The audit called the Urban Economic Development Corp. negligent in its oversight of the project, and it recommended that the government label the UEDC a "high-risk" recipient if it applies for federal funds in the future. (Marshall and Payne could not be reached for comment.)
The audit also vindicated Swinson's role with the nonprofit. "[Swinson's] efforts to regain management control of the [Minority Business Development Center] were not supported by the rest of the UEDC board, and he has been effectively excluded from board actions since that time," the audit said.
Meanwhile, as the federal government was quietly wrapping up its investigation in April 1999, Marshall was fighting another battle at the local level. The San Francisco Redevelopment Agency had just completed its own management audit of Marshall's agency and was equally unimpressed, declaring that the nonprofit was not a "healthy organization," possessing neither a "strong sense of direction [n]or drive."
But the audit also pointed to a larger failing -- a grant-giving bureaucracy that rubber-stamped funding to favored organizations year after year with little oversight. The audit noted that most nonprofits thrive in a highly competitive "funding marketplace," requiring organizations to constantly re-evaluate and improve their programs. But the Urban Economic Development Corp., the audit said, does not compete in such an environment. Aside from the large federal award, it had been receiving the same grants from the city for years, and this funding "seems to have been virtually guaranteed," the audit said, encouraging a culture of complacency.

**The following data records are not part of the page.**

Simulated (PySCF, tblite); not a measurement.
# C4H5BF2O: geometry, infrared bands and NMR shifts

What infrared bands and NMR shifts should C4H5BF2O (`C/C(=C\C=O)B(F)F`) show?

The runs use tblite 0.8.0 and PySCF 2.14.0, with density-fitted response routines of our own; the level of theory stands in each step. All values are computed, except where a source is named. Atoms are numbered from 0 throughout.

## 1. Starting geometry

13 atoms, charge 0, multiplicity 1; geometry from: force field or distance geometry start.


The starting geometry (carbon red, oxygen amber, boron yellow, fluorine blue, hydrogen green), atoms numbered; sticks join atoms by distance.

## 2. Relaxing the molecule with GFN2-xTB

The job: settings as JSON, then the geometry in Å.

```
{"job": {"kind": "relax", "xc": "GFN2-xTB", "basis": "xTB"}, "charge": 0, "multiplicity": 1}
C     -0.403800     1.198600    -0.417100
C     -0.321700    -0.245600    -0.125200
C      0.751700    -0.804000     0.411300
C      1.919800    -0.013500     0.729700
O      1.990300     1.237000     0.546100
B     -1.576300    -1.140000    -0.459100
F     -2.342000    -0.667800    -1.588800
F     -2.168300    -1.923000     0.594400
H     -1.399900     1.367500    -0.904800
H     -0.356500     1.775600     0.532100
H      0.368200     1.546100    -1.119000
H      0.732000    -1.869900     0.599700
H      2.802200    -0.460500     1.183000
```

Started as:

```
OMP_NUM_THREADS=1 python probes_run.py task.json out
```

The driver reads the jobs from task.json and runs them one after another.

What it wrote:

This stagnation is not unique to the UEDC, according to others who work in the nonprofit world. Affirmative action organizations across the country have fallen into a similar malaise.
"These programs can do a good job," says Harold Yee, director of Asian Inc., another economic development nonprofit in the city. "But like so many other projects under the federal government, the system gets prostituted."
Yee has worked on minority equity issues since Lyndon Johnson's "Great Society" program. What began as a bold idea to give a boost to minority businesses, he says, has become ghettoized -- and untouchable. "It's become too political for anyone to kill," he says. "Now the government's attitude is, "We'll feed you, but we won't pay any attention to you.' Thus the programs have become very ineffective, and sometimes corrupt."
Marshall resigned from his post on the Human Rights Commission last year and quickly became an outspoken critic of the agency. "You can't pretend to be a marriage counselor and beat your wife behind closed doors," Marshall once said, describing the Human Rights Commission's management. He also told reporters that he had been interviewed by the FBI regarding possible wrongdoing within the department's minority contracting program.
Then, in an interesting choice of timing, this summer the city yanked all its funding from the Urban Economic Development Corp., forcing the nonprofit to close its doors. Marshall and his nonprofit's board members claim it is a political payback. He might be right. It was hardly a secret that the federal government was scrutinizing Marshall's agency, but the mayor didn't question the management of the nonprofit until Marshall announced he was talking with federal authorities.
The story of the Urban Economic Development Corp., however, transcends the banality of local politics. While the local newspapers have portrayed Marshall as a whistle-blower sticking up for the rights of minority contractors, he was also allowing his own program to go to seed.
"It all makes me a bit queasy," says Swinson, who has decided to stay out of politics and stick with his retirement plans of travel and relaxation. "These guys make these grand speeches at the government conventions, talking about equality. They demand funding to help the poor and downtrodden, but they know the money will be there. Maybe some of it will get stolen, but it's all right as long as nobody gets caught. Then when somebody like me comes along and doesn't go along with the program, everybody starts running for cover."